There is a stretch of tunnel at London Bridge station, linking the Underground with the Southern Railway platforms, which is lined with half-a dozen shops of the sort that you make an emergency visit to when you are on your way to someone’s birthday party and you have forgotten to pick up a card. It is dingy and badly-lit, and the clock overhead is wrong for at least six months of the year. It is not a place you would choose to linger for longer than it takes to buy a birthday card.
In the last few months, though, it has become even more offputting. Now, as you walk through, you have to dodge large puddles of water, in the middle of which sit optimistically-placed buckets and the odd “Caution Wet Floor” sign. Sometimes, you have to dart at odd angles across the corridor to avoid being dripped on.
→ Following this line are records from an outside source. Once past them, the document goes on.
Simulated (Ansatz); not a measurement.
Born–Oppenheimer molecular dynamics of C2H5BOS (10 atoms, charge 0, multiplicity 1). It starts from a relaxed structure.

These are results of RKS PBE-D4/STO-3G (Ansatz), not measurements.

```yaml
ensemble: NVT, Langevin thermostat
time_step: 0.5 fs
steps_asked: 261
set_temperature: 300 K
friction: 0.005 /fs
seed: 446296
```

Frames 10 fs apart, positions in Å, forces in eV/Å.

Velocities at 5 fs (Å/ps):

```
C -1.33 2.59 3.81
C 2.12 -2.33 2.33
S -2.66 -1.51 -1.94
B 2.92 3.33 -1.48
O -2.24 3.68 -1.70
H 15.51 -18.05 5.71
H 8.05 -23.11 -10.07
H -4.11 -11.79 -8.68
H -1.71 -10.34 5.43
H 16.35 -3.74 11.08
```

Now. We’ve had a lot of rain this summer, I know that. But it rains a lot in winter and autumn, and it has never caused the roof of the station to develop this many leaks. Call me crazy, but I can’t help wondering whether the 310-metre-high building which has been built inches away from the tunnel could be at least partly responsible for this sudden instability.
If you are an engineer and can tell me why I’m completely wrong, please do, ideally before this evening when I will have to make the journey again. A crowded, sweaty, stinky commute is one thing. One carrying even a minimal danger of becoming crushed in a collapsed heap of brickwork and birthday cards is quite another.